Eugene Goossens, conductor of the Cincinnati Symphony Orchestra, had written to me at the end of August [1942] about an idea he wanted to put into action for the 1942-43 concert season.  During World War I he had asked British composers for a fanfare to begin each orchestral concert.  It had been so successful that he thought to repeat the procedure in World War II with American composers.

In fact, Goossens went on to request fanfares from 17 composers, including Walter Piston, Darius Milhaud, and Virgil Thomson, and even wrote one himself, but Copland’s is the only one that has remained in the active repertoire.

Additional information about this piece is provided on the Library of Congress website:

“Fanfare for the Common Man” was certainly Copland’s best known concert opener… Goossens, conductor of the Cincinnati Symphony Orchestra, originally had in mind a fanfare “… for Soldiers, or for Airmen or Sailors” and planned to open his 1942 concert season with it.

Aaron Copland later wrote, “The challenge was to compose a traditional fanfare, direct and powerful, yet with a contemporary sound.”  To the ultimate delight of audiences Copland managed to weave musical complexity with popular style.  He worked slowly and deliberately, however, and the piece was not ready until a full month after the proposed premier.

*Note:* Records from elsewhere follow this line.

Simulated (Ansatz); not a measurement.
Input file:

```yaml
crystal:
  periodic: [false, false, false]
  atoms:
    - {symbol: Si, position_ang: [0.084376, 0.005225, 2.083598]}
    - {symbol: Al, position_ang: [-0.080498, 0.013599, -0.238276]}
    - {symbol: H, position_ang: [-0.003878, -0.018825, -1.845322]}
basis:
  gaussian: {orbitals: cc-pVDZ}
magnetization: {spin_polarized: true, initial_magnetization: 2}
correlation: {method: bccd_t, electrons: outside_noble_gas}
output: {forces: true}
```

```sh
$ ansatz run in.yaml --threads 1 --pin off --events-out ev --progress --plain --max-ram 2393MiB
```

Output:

To Goossens’ surprise Copland titled the piece “Fanfare for the Common Man” (although his sketches show he also experimented with other titles such as “Fanfare for a Solemn Ceremony” and “Fanfare for Four Freedoms”).  Fortunately Goossens loved the work, despite his puzzlement over the title, and decided with Copland to preview it on March 12, 1943.  As income taxes were to be paid on March 15 that year, they both felt it was an opportune moment to honor the common man.  Copland later wrote, “Since that occasion, ‘Fanfare’ has been played by many and varied ensembles, ranging from the U.S. Air Force Band to the popular Emerson, Lake, and Palmer group… I confess that I prefer ‘Fanfare’ in the original version, and I later used it in the final movement of my Third Symphony.”

I can well understand Goossens’ puzzlement over Copland’s title.  Far from suggesting a common man, this fanfare embodies all the nobility and majesty that we might expect in a fanfare for a king, an emperor, or some other august personage.  I can easily imagine Copland wracking his brain for the title that best suited his music, and that he decided on “Fanfare for the Common Man” because, though happy to honor the common soldier, sail0r, and airman, he did not want to give his fanfare a title that might be seen as glorifying war.

In this video, we hear the New York Philharmonic conducted by James Levine in a live performance at Carnegie Hall.  Two things stand out as especially noteworthy about this performance.  The first is the extraordinary unison of the four trumpets at the beginning of the piece.  Except for the volume of their sound, we might easily imagine that we are hearing not four trumpets, but one.  The second is the concentration and precision of the timpanist, Roland Kohloff, principal timpanist of the New York Philharmonic for 32 years.  In one of the comments that accompany the YouTube video of this performance, Kohloff’s daughter, Jami Grassi, wrote the following tribute to her father:

So, maybe I dare to say, or not, the timpanist is my father, Roland Kohloff.  He never cared whether there was a camera on him or not, performing for one person or a million.  He just loved to play music.  Student of Saul Goodman’s, my uncle.  Musicians who play from and with heart make expressions with their faces and their bodies, conductors included.  All I hear when I listen to this is the beauty of each individual’s musicianship collectively playing together in this beautiful moment.  Most of these musicians, as my father, are no longer on this earth, but they leave a legacy through their perfor-
mance and with their families who love them.  For me, this is simply watching my papa play with his heart and his soul and I get to watch this and remember him forever.  I Love This.